Their shenanigans began during early childhood; my grandma dreaded each phone call from Pasteur Elementary School. Uncle Kenny had something like 12 brothers and sisters so the Peto house was where all the action was. Ma Peto once had a bee fly up her skirt and the kids still tell about that day as she dashed around the yard screaming.
The only physical thing separating Uncle Kenny and my dad’s Chicago brick bungalows was an 8′ gangway between their houses. There was about 3′ of grass, a sidewalk, a chain link fence on the property line, and then 3′ of more grass. They could look into each other’s bedroom windows. Sign language worked for a while, but they figured they could improve upon it. Each ” borrowed” enough parts from local pay phone booths to construct a working line suspended between their windows. Piece by piece, by trial and error, they mastered a voice system that worked. Only God knows what they talked about into the wee hours. Ma Bell was on a need to know basis and she didn’t need to know.
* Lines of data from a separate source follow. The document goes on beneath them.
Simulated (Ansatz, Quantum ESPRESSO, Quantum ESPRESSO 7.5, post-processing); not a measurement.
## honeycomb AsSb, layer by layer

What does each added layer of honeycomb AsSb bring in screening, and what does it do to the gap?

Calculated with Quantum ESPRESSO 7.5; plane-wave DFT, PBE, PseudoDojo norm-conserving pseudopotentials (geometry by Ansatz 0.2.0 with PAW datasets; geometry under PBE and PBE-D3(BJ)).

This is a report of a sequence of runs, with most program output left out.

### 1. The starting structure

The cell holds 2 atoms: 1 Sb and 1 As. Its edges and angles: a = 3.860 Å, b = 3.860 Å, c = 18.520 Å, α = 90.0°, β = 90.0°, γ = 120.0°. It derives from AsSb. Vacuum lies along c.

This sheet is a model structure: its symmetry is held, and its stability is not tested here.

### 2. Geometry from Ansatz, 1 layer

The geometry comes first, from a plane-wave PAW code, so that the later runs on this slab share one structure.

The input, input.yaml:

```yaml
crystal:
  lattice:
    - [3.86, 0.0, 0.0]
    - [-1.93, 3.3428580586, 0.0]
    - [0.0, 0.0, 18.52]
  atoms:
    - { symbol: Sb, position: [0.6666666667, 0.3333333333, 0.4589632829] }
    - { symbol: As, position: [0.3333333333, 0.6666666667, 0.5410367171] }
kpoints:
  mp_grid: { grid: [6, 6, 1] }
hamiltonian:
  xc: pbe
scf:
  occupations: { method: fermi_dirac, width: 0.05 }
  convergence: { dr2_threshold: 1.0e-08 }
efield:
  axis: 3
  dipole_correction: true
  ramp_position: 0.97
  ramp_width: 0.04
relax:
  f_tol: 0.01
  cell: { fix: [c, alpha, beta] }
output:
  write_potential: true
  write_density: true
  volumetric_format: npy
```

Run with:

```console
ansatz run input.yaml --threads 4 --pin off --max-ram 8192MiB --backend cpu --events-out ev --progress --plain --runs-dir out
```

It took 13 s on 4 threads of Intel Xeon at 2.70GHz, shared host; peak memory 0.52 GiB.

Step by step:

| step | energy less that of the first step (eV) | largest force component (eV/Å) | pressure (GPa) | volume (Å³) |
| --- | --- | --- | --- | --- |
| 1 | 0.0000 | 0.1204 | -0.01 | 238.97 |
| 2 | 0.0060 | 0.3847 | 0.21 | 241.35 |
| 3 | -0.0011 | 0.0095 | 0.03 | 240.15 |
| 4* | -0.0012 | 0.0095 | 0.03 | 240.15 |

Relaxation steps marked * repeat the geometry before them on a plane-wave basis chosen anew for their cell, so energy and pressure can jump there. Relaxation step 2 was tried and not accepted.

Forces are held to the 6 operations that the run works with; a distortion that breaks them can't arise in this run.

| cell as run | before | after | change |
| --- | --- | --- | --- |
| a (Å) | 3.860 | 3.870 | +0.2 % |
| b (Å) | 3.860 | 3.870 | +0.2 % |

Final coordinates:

There was the time when my dad, who contracted polio in 1945 at the age of 4, was famous for hitting other kindergarten kids with his crutches in the school playground. Grandma damn near expected a call once a week telling her how her Jimmy was a bad boy. He sought revenge the summer of 6th grade by breaking into the school and smashing garlic cloves real hard with his “good foot” into the wood classroom floors. By September, the school was ripe and could not open.
In 8th grade he and Uncle Kenny blew up the science lab.
For winter kicks, the two of them would crawl up a fire escape attached to a two story brick building at the corner of 63rd and Cicero, onto Pete the Shoemaker’s flat roof, (Pete turned the soles and made all of my dad’s shoes with a 7″ left foot lift). Pete’s brick building had a rook tower facade, perfect for striking innocents and hiding hoodlums. Together, the two boys would spend hours making ice balls. They would wait for the city buses to stop at the corner and then bomb the folks getting on board. At the first sound of sirens, they would climb down the fire escape and run back to safety at their homes, just across the alley. A couple of real sharpies.
They never stopped making trouble. In their 40′s, they decided it would be a good idea to burn a rubber tire pile which resulted in the Edens Expressway being shut down. Did I mention their fixation with M-80′s? “Fire in the hole” at Devils Lake State Park in Wisconsin every 4th of July. They blew them off in the water to watch the fish float and also wedged firecrackers into tree forks to “light ‘em and run”.
One summer, in the late 60′s, they built a “motor chopper” for my little brother. They designed and manufactured a bike with an 8 horse Briggs & Stratton engine and a seat built for two. Woody and I rode that thing up and down the alleys at 52nd and Kedzie. We even brought it up north to explore logging trails near Crystal Falls, MI.
Back before adolescents had video games and cell phones, there were plenty of innocent troublemakers and real life “games” being played!